Francis Murphy (Australian cleric)
|The Most Reverend
|1st Roman Catholic Bishop|
|Diocese||Diocese of Adelaide|
|Installed||22 April 1842|
|Term ended||26 April 1858|
|Successor||Patrick Bonaventure Geoghegan|
|Consecration||8 September 1844 (Bishop) in St Mary's Cathedral, Sydney|
|Born||20 May 1795
Navan, County Meath, Ireland
|Died||26 April 1858
Adelaide, South Australia, Australia
|Buried||St. Francis Xavier's Cathedral, Adelaide|
|Denomination||Roman Catholic Church|
|Parents||Arthur Murphy and
Bridget Murphy (née Flood)
|Occupation||Roman Catholic bishop|
|Alma mater||St Finian's College, Navan;
St Patrick's College, Maynooth
Murphy was born at Navan, County Meath, Ireland, eldest son of Arthur Murphy, brewer and distiller, and his wife Bridget, née Flood. Murphy was educated at St Finian's College in Navan, then the diocesan seminary and Maynooth College. He was ordained deacon in 1824 and a priest in 1825; he worked for four years at Bradford and for about seven years at St Patrick's, Liverpool, where he met Dr William Ullathorne who enlisted Murphy for the Australian mission.

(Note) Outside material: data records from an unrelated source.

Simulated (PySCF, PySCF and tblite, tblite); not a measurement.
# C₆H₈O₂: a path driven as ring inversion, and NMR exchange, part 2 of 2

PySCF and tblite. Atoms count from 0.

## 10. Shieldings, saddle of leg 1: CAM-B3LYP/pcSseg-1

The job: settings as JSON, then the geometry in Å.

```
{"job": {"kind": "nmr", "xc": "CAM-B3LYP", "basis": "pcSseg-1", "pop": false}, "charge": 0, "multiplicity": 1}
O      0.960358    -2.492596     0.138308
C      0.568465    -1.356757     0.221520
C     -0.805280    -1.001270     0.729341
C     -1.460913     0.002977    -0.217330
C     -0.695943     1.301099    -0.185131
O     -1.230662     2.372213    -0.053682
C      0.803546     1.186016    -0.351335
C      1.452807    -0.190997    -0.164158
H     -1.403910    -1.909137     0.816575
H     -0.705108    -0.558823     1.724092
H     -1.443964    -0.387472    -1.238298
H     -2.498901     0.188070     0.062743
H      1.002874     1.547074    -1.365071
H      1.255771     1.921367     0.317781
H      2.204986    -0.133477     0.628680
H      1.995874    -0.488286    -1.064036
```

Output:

Murphy arrived in Sydney in July 1838 and his influence was immediately felt in the diocese. There was much sectarian feeling in Sydney, Murphy proved to be an able defender of his Church. In November 1840, when Bishop John Polding left Sydney on a visit to Europe, Murphy was appointed vicar-general of the diocese during the bishop's absence. On 8 September 1844 Murphy was consecrated first bishop of Adelaide at St Mary's Cathedral, Sydney. In the following month went to Adelaide, calling in at Port Phillip where he officiated at the first Pontifical High Mass celebrated in Melbourne.
First Bishop of Adelaide
When Murphy began his work in Adelaide, he did not have a church, school or presbytery; and only one priest to assist him. At this stage he was advised that a Mr W. Leigh of Leamington, England, had given over £2,000 for the use of the Adelaide diocese. This money was invaluable at the moment, and though the adherents of the church were few in number and their means were mostly small, in less than two years there were three churches, and an additional priest had arrived. In common with the other sects the Roman Catholics were allotted a small government grant for five years from 1846, and in that year Murphy visited Europe, returning in 1847 with two additional priests. In 1849 Murphy felt it necessary to renounce the government grant on account of the conditions imposed with it. The gold rush to Victoria in 1851 very nearly emptied Adelaide and the diocese was in great difficulties. One of the priests, however, followed his flock to the diggings, and succeeded in raising £1,500 which was spent on land as an endowment for the diocese, and soon afterwards Mr Leigh presented it with a farm of 600 acres (2.4 km2) near Adelaide.
Murphy was untiring in his work, travelling and preaching in all the settled parts of the colony, and his diocese gradually prospered. At the time of his death there were 21 churches and 13 priests. His amiable character led to his being asked on more than one occasion to act as mediator when difficulties arose in other dioceses, and while on a mission of this kind in Tasmania in connexion with the unfortunate differences between Bishop Robert Willson and Arch-priest Therry, Murphy contracted a severe cold which developed into consumption (tuberculosis). He died at Adelaide on 26 April 1858 and is buried in St. Francis Xavier's Cathedral, Adelaide.
Murphy was a tall, active man, simple in manner and tastes, and though sometimes hasty tempered, had a kind nature. He had a good voice, was an excellent preacher, and was eminently fitted to be the pioneer bishop in a colony where his co-religionists were comparatively few in number.